Have you ever encountered this kind of scenario? Never, or you ran into this situation for every project in your past?

There is a Chinese saying: 幸福的家庭都是相似的,但不幸的家庭各不相同 (All happy families are alike, but each unhappy family is unhappy in its own way).  Software development is similiar, all success projects are alike, but each failed project has its own reason for the failure.

What could be the success and failure factors  for the projects I experienced or heard of? There could be many. I am listing those common one I can think of for reference.

1. People expertise management;

Jack Ganssle mentioned that the best quartile engineer was 300% more productive than the lowest 25%.  In fact,  thinking about the investment your company has made on system integration test, post-release support, and think about the potential profit if your company win the next contract because you made good impression to your customer, the impact is not just 300%. There are plenty of talks on this, I don't need to explain any further. All I want to say is it is important to select the right people, assign them to do the right thing, and have the right process to build up expertise in short time.

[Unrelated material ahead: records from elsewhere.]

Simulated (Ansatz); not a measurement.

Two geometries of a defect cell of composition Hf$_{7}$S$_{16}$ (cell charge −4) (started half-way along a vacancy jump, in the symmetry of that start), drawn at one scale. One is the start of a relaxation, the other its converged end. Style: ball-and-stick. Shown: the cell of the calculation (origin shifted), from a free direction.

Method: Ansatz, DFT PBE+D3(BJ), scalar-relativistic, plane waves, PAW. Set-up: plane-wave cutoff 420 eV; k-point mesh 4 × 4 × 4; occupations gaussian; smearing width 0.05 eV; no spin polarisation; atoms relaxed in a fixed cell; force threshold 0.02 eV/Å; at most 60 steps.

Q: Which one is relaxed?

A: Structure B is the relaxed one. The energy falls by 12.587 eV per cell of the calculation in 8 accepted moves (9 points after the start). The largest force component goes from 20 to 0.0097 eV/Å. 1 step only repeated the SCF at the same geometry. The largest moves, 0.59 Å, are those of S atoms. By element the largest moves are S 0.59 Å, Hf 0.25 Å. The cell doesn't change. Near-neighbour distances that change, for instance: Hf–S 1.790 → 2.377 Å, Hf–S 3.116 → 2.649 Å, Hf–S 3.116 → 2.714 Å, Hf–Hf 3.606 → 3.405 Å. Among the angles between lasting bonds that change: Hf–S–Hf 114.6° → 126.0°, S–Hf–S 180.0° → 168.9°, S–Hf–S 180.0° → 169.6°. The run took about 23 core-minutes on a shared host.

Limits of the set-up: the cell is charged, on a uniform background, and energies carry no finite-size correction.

Well, it is easy to say but difficult to achieve.  ??!! In reality most of the project will start with a several key members, who usually have certain years of industry experience, but may or may not have the domain knowledge. While the rest of the team members may just have average programming skills.

Given the fact that most software development teams have 5 to 25 Engineers, I would assume a success project team needs to have 2 or 3 senior level members. They need to lead the project planning/execution, risk analysis and be the contact points of the project team. The project managers should have the technical expertise to do the estimation and interview new comers.  In general, these 2 or 3 senior member of the team, including the project manager, would need to predict and handle potential risks also. BTW: this does not mean that more than 25 Engineers cannot work on the same product. Some giant software product team has thousands of software Engineers, like in those telecom vendors working on CDMA or GSM system.  This is called project scalability. We will talk about this later.

Interview is one of the important process to find the right team members. Ask the candidates to explain what he has done in the past. The methodology is similar every where, so if the candidates can explain his past project well, there is a high chance he can do this well in the future too. Relevant experience will be helpful, but it does not mean candidates without relevant experience cannot contribute. In the software industry, C programming skill, Object oriented methodology is unique, ask him about some questions like pointer manipulation, or explain the concept of OO will do.

It will be good if the senior members of the team have the domain expertise in advance. The reality is sometimes all of the team members are new to the domain. The domain expertise build up has to be through regular brainstorming, especially at the early stage. I would suggest to reserve 10% of the project team time to do this, and 50% of the project team time during the requirement gathering and design stage. My personal preference is to start with a presentation on what is going to be done. My personal experience is after every-time I explain to others, or others explain to me, then we got some new understanding.

Software Engineers are human beings, they will need their social life. Project manager and architect have the responsibility to partition the logic and timeline, predict the risk, and communicate to the team members. If the project team members are over-relax at the beginning, work against with each other implicitly and have to work 14 hours a day, 7 days per week (actually with low productivity) at the late stage of the project, it means the project manager and architects are not qualified for their job!

2. Requirement Flow - Requirement Integrity.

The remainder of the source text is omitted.